The Turks were largely but not exclusively Sunni Muslim. They reduced the Caliphate of Baghdad to ceremonial significance. In the countries they conquered, their rulers adopted the Arabic word “sultan,” meaning “authority,” as the title for the holder of real political power. They went far west, sacking Jerusalem (only Christians were spared), but failed to conquer Egypt. Most important, they ended Byzantine control over most of Anatolia in 1071, at the Battle of Manzikert. That battle was the proximate cause of the Crusades.

The 11th century is also the time when the Latin, Roman Catholic Church of the West and the Greek, Orthodox Church of the East are usually said to have split. The Great Schism occurred in 1054, when the pope of Rome and the patriarch of Constantinople exchanged mutual anathemas. Runciman makes very clear, however, that neither side regarded the differences between the Latin and Greek churches as permanent until the 13th century, or even the 15th. In fact, it was during one of the partial reconciliations between Rome and Constantinople that the Emperor Alexius I asked Pope Urban II, almost as an afterthought, for Western assistance in driving back the new Muslim encroachments onto historically Byzantine territory. The idea was that this would again make it possible for Western pilgrims to visit Jerusalem safely.

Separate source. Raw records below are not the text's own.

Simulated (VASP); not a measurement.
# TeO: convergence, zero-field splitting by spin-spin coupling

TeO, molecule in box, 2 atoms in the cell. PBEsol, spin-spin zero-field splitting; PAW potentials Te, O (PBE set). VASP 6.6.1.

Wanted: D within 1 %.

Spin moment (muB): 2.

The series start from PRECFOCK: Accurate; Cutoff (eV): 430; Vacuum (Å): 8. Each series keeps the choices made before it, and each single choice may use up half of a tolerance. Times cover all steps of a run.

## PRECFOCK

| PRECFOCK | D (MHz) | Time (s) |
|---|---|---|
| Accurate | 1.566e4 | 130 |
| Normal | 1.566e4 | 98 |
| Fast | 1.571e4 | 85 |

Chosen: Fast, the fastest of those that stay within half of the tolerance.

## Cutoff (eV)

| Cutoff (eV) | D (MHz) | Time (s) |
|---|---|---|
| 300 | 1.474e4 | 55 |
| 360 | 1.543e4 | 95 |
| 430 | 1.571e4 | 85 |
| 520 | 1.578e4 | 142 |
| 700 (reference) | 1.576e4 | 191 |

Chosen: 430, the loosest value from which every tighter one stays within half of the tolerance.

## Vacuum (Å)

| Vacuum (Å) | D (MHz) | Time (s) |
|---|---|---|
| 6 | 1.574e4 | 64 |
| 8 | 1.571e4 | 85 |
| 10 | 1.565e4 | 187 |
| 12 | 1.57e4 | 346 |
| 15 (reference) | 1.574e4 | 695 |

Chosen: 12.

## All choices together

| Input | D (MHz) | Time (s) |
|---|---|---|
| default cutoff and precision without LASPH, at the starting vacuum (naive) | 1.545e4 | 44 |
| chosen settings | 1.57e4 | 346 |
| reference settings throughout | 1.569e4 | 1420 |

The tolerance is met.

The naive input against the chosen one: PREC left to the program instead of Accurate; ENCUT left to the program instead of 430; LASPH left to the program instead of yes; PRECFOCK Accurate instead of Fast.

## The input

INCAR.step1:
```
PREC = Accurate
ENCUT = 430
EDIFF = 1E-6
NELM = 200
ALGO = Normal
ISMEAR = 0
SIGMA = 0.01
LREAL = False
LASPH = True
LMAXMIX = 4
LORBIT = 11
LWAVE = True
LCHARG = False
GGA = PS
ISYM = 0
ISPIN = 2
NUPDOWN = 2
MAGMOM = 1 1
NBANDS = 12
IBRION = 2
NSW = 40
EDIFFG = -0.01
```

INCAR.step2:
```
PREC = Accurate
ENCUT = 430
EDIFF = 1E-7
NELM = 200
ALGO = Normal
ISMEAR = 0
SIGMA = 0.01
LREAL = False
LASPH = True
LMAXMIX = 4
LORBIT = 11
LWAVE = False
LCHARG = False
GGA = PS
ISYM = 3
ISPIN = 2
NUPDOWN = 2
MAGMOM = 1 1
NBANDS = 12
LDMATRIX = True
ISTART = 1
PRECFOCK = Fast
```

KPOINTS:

Western warriors fighting for Byzantium were not a novelty. The emperor's own Varangian Guard of Englishman and Vikings is familiar to every student of history (and indeed to every student of the better comic strips). Companies of Frankish knights had long featured in the empire's armies. (At least in the beginning, most of the “franks” in the east were from what would become France, but the term later referred to any Westerner.) Alexis I would no doubt have been satisfied with one or two thousand extra mercenaries. What he got was a mass movement.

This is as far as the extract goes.